Neural networks on bag of words

  • We can build neural networks on bag-of-word vectors

    • Do a one-hot-encoding with 10000 most frequent words

    • Simple model with 2 dense layers, ReLU activation, dropout

self.model = nn.Sequential(
    nn.Linear(10000, 16),
    nn.ReLU(),
    nn.Dropout(0.5),
    nn.Linear(16, 16),
    nn.ReLU(),
    nn.Dropout(0.5),
    nn.Linear(16, 1)
)

Evaluation

  • IMDB dataset of movie reviews (label is ‘positive’ or ‘negative’)

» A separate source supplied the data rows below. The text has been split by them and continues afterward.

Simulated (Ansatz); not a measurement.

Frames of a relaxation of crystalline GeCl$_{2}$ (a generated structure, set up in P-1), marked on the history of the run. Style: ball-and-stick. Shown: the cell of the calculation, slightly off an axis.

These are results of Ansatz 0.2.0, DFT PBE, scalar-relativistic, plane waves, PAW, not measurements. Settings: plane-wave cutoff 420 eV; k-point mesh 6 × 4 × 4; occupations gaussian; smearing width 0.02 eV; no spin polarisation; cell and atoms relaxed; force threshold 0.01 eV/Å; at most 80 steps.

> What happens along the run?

  • Take a validation set of 10,000 samples from the training set

  • Works prety well (88% Acc), but overfits easily

import torch
from torch.utils.data import DataLoader, Dataset
from collections import Counter
import torch.nn as nn
import torch.nn.functional as F
import pytorch_lightning as pl
from IPython.display import clear_output
import numpy as np
import matplotlib.pyplot as plt
import re
from datasets import load_dataset

# 1. Load raw text data from Hugging Face
print("Downloading/Loading IMDB dataset...")
dataset = load_dataset("imdb")

# Shuffle the training dataset so we get a mix of positive and negative reviews
shuffled_train = dataset['train'].shuffle(seed=42)
train_texts, train_labels = shuffled_train['text'], shuffled_train['label']
test_texts, test_labels = dataset['test']['text'], dataset['test']['label']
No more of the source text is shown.